Thursday, April 13, 2006

Other people must do this too - I hope

A little spring cleaning is going on at the studio of quiltbabe, prompted by the need to store in the pantry* some of the groceries that were too good a deal to pass up this week.

Consolidating and sorting the dry supplies - adding the new rice to the little bit left in the tupperware container of old, opening the graham crackers and putting them in an airtight container, putting a couple of cans of this and that in the cupboard near the stove, and the rest in the stack for the pantry - went well enough. It was when I started pulling things out of the pantry to rearrange them I ran across something odd.

Why did I buy a full pound of kosher salt?

Apparently it was purchased a while ago, and for a specific purpose. Or so I assume, since I can't for the life of me remember what that may have been. A craft project? Unlikely.

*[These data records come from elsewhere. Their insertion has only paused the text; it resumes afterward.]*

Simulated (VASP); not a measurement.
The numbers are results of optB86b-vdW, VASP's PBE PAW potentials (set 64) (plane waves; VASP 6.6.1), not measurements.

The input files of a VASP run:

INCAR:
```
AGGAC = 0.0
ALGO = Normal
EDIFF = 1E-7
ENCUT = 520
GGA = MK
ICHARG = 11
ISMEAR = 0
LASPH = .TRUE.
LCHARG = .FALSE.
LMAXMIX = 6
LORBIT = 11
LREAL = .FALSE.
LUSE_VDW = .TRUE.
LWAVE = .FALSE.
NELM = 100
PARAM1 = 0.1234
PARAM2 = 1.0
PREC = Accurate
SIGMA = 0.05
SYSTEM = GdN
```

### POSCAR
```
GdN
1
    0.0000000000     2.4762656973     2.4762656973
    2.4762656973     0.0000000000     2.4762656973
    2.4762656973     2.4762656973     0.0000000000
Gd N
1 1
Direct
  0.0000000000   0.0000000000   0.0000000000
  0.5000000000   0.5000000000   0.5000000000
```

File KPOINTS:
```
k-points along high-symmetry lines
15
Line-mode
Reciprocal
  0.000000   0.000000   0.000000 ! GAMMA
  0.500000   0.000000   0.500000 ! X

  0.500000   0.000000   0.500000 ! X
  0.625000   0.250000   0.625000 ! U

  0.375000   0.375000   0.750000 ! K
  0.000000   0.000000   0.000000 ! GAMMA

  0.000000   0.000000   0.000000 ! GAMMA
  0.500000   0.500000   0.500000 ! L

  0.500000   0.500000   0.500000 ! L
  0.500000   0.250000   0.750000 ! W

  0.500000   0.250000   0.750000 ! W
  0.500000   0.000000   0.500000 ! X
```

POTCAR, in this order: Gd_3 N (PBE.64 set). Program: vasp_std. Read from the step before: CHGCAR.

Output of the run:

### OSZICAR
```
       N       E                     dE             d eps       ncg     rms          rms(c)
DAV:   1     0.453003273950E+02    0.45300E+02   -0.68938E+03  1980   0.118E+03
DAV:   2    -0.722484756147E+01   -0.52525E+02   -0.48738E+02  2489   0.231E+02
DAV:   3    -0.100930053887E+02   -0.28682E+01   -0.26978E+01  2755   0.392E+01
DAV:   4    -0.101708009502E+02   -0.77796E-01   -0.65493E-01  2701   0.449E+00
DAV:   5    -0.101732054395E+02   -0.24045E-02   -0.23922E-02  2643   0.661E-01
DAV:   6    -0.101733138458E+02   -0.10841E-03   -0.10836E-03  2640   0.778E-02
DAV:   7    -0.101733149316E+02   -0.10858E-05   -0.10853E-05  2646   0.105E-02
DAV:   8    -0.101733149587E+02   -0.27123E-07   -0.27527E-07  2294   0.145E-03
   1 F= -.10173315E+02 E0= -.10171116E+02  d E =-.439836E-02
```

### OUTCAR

I can only conclude I had a new brine recipe to try, and planned to use the salt for that. Naturally, I have no idea where that recipe may be. If any of you have any good brines, please pass them along. In the meantime, here is one of my favorites. I've done it with pork chops, but it really gets raves from guests when I use it for a pork tenderloin. Increase the soaking time to about 4 - 8 hours, depending on the size of the tenderloin. Bake as you usually would, until a meat thermometer reads 160 degrees.

Maple Brined Pork Chops
Four servings

2 cups boiling water
2 TBS kosher salt
1 cup unsweetened apple juice
1/4 cup maple syrup
1 teaspoon maple extract
1/4 tsp allspice
4 5-ounce pork chops

Stir the boiling water and salt together until the salt is dissolved. Refrigerate until cold.

Put pork chops in a baking dish just large enough to hold them in a single layer. Mix all other ingredients into the salt water mixture and pour over the chops.

Refrigerate at least 4 hours, turning chops occasionally.

Remove chops from brine and dry on paper towel. Discard brine. Cook chops in skillet with a little bit of vegetable oil until golden brown on each side, and instant read thermometer reads 160 in the center.

*For those who are not old enough to know what one is, or have not lived in a house old enough to have it, a real pantry is a little walk-in closet type of room with cupboards rising up from the floor to a counter, and shelves up above. It's used for the storage of dry/canned food, dishes, extra plastic containers, papertowel rolls, miscellaneous kitchen hand tools and infrequently used utensils, small power tools, the mops, ironing board, stepstool, WD-40, plant food and almost anything else your heart desires. Mine has a window over the counter at the back - a perfect place to cool pies if I ever made any. I've never lived in a house without one, and never care to. The little closets with a few shelves that modern builders are wont to call "pantry" just don't do it for me.